From DTDs to Documents

September 27, 2000

The questions I've dealt with so far in this column have been on general topics like "Which parser should I use?" and "What is markup?" This month we'll delve into a couple of deeper subjects.

Q: Can you give some guidelines for how to create a good DTD?

A: I'll assume here that you've looked into using XML Schemas instead of DTDs and decided, for one reason or another, to stick with the latter. In that case, the first question you need to ask is whether an existing DTD fulfills your exact need or something close to it. Some good places to look for existing DTDs are

James Tauber's schema.net site.
The XML.org Registry, with a search page at http://registry.xml.org:2020/repository/ui/home.jsp.
xmlTree.

Or you can use a search engine such as Google, using search terms like "music DTD," if that's your interest, or "automotive DTD," "address book DTD," and so on.

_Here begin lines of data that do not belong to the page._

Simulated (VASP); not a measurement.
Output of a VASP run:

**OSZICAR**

Once you're satisfied there aren't existing DTDs you can adopt or use as-is, then you need to know some guidelines. Here are a few such guidelines, all of which assume you've already taken the time to learn the syntax of DTDs. There's no way this list can be considered comprehensive; entire shelves of books exist on the subject, especially if you include those on SGML DTDs.

Maintainability

First, you want your DTD to be easily maintainable. This means two things: legibility and usability. Legibility includes all the physical characteristics of the DTD itself: liberal use of whitespace, for example, and comments (especially explaining the nasty little bits whose purpose you're likely to forget in six months). A very usable DTD means that it's structured according to some logical design, and that it's modularized in some rational way -- without going to crazy extremes. A modularized DTD is one that you have, to the extent possible, broken into DTD fragments, which can then be included in a main DTD using external parameter entities. Such DTD fragments are much easier to update and much easier to share and can be assembled in all kinds of interesting ways, perhaps even by DTDs that you yourself don't devise.

Elements or attributes?

Second, take a stance on the elements-or-attributes question, decide why you've adopted that stance, then stick to it in your content models and ATTLIST declarations. Perhaps the authoritative source on this enduring question is Robin Cover's page of commentary and links. If nothing else, note Robin's use of the word "anathematize" -- a word appearing most commonly in the context of religious heretics. There is indeed a religious-war flavor to the enduring debate.

Versioning

Finally, decide how you're going to handle versioning. This is the problem that arises when you add to, subtract from, or modify your existing DTD. This is a problem because later changes may break documents whose validity depends on a element or attribute (or other aspect of the DTD) that is no longer present, or present in some different way. Your decision on how to handle versioning will hinge on whether you choose to eschew backward compatibility (and rename your DTD), or attempt to preserve compatibility of documents written against the old DTD.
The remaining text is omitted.